WASHINGTON (Legal Newsline) – It appears unlikely that the U.S. Supreme Court will review a judgment that says the Federal Communications Commission does not have the authorization to require businesses to include an “opt-out” notice on solicited fax advertisements.

“I would be surprised if the Supreme Court took up this issue because the reasons typically justifying Supreme Court review are just not present,” attorney Justin O’Neill Kay told Legal Newsline.

Justin O. Kay
Justin O. Kay

Kay, an attorney with the Chicago-based law firm of Drinker Biddle & Reath, is experienced in cases involving the Telephone Communications Protection Act, originally passed in 1991. The act prohibits the sending of “unsolicited” facsimile or fax advertisements advertising property, goods or services without the recipient’s approval written or otherwise.

In 2005, Congress amended the TCPA with the Junk Fax Act addition, creating an exception to the rule to permit an unsolicited fax advertisement to be faxed to a recipient if the sender and the recipient have an “established business relationship,” or EBR, and if opt-out language is included in the fax.

A 2006 order by the FCC, however, sought to require opt-out language on both EBR faxes and solicited fax advertisements.

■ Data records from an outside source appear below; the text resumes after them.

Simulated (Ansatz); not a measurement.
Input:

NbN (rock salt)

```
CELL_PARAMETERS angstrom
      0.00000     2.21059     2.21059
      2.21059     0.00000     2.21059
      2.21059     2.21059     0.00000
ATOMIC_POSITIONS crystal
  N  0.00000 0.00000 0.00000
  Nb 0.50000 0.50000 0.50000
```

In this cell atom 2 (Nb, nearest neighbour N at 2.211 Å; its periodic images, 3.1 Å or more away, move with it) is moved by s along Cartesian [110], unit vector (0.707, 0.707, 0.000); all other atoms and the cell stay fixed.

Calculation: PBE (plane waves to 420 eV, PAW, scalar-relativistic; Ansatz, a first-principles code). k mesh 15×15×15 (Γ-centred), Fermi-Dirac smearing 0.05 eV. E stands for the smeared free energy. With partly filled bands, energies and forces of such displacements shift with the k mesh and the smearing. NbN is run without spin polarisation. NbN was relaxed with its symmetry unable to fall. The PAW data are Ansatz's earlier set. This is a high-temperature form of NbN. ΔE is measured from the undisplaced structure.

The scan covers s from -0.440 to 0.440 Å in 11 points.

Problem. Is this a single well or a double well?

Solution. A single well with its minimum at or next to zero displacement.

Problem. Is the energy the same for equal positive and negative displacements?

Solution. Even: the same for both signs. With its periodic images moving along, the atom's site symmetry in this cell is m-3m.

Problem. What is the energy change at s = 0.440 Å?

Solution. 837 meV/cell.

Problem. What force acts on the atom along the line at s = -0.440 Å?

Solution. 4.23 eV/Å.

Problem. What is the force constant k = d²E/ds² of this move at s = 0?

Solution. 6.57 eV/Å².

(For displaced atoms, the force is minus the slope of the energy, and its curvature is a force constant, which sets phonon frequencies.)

“Plaintiffs’ attorneys seized on this and began filing lawsuits claiming that even though their clients specifically requested faxes, they were entitled to damages of $500 to $1,500 per fax because those faxes did not include the specific opt-out language,” Kay said.

Defendants sought relief from the FCC, and in 2014 a divided FCC (a three-Democrat majority versus two Republican dissenters) issued an order that the FCC had the authority to require opt-out notices on solicited fax advertisements. Kay noted that the FCC had agreed its 2006 decision was unclear and granted waivers of the requirement to individuals and entities.

The plaintiffs included Bais Yaakov, a Jewish Orthodox elementary and secondary school in New York. The defendants included Anda, a generic drug company. Both sides appealed. The cases were consolidated in the U.S. District Court for the District of Columbia.

On Jan. 16, the FCC and defendant companies being sued over alleged violations of the TCPA urged the U.S. Supreme Court to reject an earlier petition filed by the plaintiffs seeking a review of a March 2017 U.S. Court of Appeals for the D.C. Circuit decision.

“The D.C. Circuit disagreed with the FCC and held that although the act requires an opt-out notice on unsolicited fax advertisements, it does not require a similar opt-out notice on solicited fax advertisements,” Kay said. “Nor does it grant the FCC authority to require opt-out notices on solicited fax advertisements.”

Plaintiffs had typically sought to certify classes in TCPA fax lawsuits because a class eliminated the individual issue of whether a fax was solicited nor not.

“When the D.C. Circuit eliminated the opt-out notice requirement for solicited faxes, plaintiffs’ attorneys were faced with a much tougher hill to climb,” Kay said. “District courts have already started using the decision to deny certification of such classes. That’s why the plaintiffs are seeking Supreme Court review; it’s a case-killer.”

Kay said the FCC no longer supports the plaintiffs’ interpretation in the class action because with the advent of the Trump Administration, there is a Republican majority on the FCC.

“The dissenting view is now the official (FCC) position that Congress did not authorize the FCC to require opt-out notices on solicited fax advertisements,” he said.